From Fear to Action: How to Craft Cybersecurity Campaigns That Actually Change Behavior
Briefly

Fear-based cybersecurity messaging generates anxiety but rarely produces meaningful behavior change; it often causes recipients to tune out, freeze, or treat security as someone else's problem. The root cause is communication, not technology. Cybersecurity awareness requires PR and marketing tactics that build connection, consistency, and creative strategy to encourage actions like password updates and multi-factor authentication. Effective behavior-change campaigns simplify decisions, tell stories, and persistently meet people where they are. Jigsaw's personalized tools for high-risk users applied this empathy-driven approach through a phishing quiz, account protection, password alerts, and DDoS mitigation tailored to journalists and activists, modeled on real attack simulations and user stories.
In the cybersecurity world, fear is easy to sell. Headlines announce devastating breaches. Alerts warn us that phishing emails are on the rise. Yet for all the anxiety that cybersecurity messaging generates, it rarely leads to meaningful behavior change. In fact, scare tactics often backfire. People tune out. They freeze up. Or they file the message away under "someone else's problem."

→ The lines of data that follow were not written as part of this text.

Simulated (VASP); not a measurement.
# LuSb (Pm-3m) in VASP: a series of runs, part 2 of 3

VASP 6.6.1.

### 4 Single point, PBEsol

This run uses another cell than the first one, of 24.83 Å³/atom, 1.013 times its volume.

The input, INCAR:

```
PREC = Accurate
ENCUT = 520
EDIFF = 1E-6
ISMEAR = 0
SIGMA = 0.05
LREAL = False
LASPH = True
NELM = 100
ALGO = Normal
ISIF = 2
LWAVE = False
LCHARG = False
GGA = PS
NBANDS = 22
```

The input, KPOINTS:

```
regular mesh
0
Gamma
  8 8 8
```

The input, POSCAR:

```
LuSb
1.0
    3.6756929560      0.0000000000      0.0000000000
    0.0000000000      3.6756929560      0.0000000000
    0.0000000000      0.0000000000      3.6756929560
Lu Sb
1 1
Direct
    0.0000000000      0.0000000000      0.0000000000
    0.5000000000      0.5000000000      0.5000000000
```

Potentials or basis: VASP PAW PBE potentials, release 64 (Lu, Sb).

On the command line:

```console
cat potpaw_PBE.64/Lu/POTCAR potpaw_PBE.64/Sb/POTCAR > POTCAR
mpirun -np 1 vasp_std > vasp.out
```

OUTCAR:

Getting people to adopt secure behaviors like updating passwords or enabling multi-factor authentication is not all that different from getting them to recycle, wear sunscreen, or floss regularly. It takes more than awareness. It takes connection, consistency, and creative strategy. The cybersecurity industry would benefit from drawing more directly from the public relations and marketing playbook. We already know what works. The best behavior-change campaigns understand how people think, feel, and act.